EECS admits more students to increase revenue
This is how the school will increase its income from education while developing world-class education for the future. Director of first and second cycle education, Markus Hidell, reflects on his vision for future education and the President’s requirements for balanced finances.
In 2022, not enough students were educated at KTH. The Swedish government funds universities each year based on the expected number of students. Failure to meet this number forces the universities to pay back parts of the funding. This underperformance is part of the decision by President Anders Söderholm to conduct an overhaul of KTH’s finances. Schools have been asked to identify measures to increase in existing educational offerings, without increasing costs.
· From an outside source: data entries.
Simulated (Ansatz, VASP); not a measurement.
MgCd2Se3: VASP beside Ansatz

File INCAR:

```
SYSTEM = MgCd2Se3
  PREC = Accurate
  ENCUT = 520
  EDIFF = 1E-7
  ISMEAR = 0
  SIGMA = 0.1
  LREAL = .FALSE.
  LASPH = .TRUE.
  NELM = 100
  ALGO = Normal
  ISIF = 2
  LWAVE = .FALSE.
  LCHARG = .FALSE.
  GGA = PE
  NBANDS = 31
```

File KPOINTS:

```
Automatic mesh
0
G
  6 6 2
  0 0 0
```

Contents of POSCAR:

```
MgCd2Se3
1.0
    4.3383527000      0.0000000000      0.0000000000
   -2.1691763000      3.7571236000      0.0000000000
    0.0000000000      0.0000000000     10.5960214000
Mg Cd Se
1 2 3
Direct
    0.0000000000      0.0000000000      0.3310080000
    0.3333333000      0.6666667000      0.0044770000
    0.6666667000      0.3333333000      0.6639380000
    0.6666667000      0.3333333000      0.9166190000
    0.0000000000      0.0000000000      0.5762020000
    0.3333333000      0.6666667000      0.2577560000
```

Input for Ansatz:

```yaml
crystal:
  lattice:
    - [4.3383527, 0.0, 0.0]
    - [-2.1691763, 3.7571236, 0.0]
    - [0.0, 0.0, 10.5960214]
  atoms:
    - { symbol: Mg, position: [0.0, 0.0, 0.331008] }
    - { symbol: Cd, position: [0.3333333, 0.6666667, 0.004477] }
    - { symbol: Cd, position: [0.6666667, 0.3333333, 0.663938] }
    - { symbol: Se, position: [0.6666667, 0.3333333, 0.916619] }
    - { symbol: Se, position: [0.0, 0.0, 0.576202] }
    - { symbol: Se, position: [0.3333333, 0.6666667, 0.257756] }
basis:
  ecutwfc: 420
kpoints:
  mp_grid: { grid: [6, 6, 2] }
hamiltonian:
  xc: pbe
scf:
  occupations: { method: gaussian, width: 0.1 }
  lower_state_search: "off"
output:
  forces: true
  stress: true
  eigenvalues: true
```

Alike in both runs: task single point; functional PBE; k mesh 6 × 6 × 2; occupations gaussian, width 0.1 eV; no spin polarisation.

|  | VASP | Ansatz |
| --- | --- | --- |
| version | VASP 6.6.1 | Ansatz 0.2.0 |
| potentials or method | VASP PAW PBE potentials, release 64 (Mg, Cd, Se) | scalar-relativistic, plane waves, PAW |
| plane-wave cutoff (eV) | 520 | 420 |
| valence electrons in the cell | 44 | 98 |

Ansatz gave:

How to increase education income
“This landed on my desk just a few days after I took over as acting director of first and second cycle education,” explains Hidell. “It set in motion an extensive activity in KTH's First and Second Cycle Education Committee, at all schools and in the University administration.”
The most important activities are linked to efforts to increase revenue and income over the next two years:
“Partly, it is about increasing the revenue already in 2023, and partly about increasing the income in the slightly longer term in 2024. To do so, we need to increase the number of students admitted to our programmes and independent courses while making sure more of them also graduate”, Hidell says.
The most effective way to increase revenue is to admit more students, primarily at the master's level. However, the school have also initiated an increase in places on undergraduate programs and within the range of independent courses.
Hidell stresses the importance of doing this in a sustainable manner: “We must carry out this increase responsibly and maintain the same high quality of the students and the courses we deliver. They cannot be overcrowded.”
The new admission numbers are based on estimates that should compromise education quality or contribute to a worse working environment for teachers, course managers and programme managers.
More students in the programmes
The number of admissions to the EECS master's programme has now increased by approximately 10 per cent, from 750 to 830 students. Examples of such programmes include Embedded Systems, Systems Engineering and Robotics and Distributed Systems.
“Other programmes with high application pressure have chosen to keep the number of places the same because they already have as many students as they can handle. And that is the way it should be.”
Two undergraduate programmes will also be accepting more students. The 5-year engineering programme in Electrical Engineering and the international bachelor’s programme in Information and Communication Technology accepts ten extra students each.
“This is at the request of the programme director. Both programmes have a high and steadily increasing application demand from prospective students.”
Also, the number of incoming exchange students will be slightly more this year, with a focus on trying to recruit more students from the EU.
An incoming exchange student provides as much income during the autumn as a programme student. Another advantage is that it benefits teachers during the spring semester when many students do their degree projects, which we know is extra resource demanding.
“The international coordinators have registered an increasing interest from prospective international students. This has allowed KTH to accept more incoming students than originally agreed with the partner university.”
Ensuring world-class education
“Future Education at KTH” is a change programme designed to ensure that KTH provides relevant and high-quality education also in the future. Led by Joakim Lilliesköld and Per Fagrell, it will run between 2023–2027. Over 2023, frameworks and principles have been created to guide education development.
“Now, we move from formulating principles and anchoring to concrete measures. All schools have developed activities that are in line with Future education,” Hidell explains.
Each school receives a financial contribution of one million SEK from the change programme to carry out the activities. The schools themselves must co-finance with the same amount.
“Some of our proposals are things we intended to do anyway, but we now get an extra boost and focus with the help of Future education.”
EECS submitted several proposals, four of which were selected for the programme. All proposals were required to be innovative and scalable to other activities. This means that once a pilot project has been deemed successful, it should have implications several other areas.
“This is only a first step for activities starting immediately or in the fall. There will be an opportunity to initiate other projects within the framework of Future education.”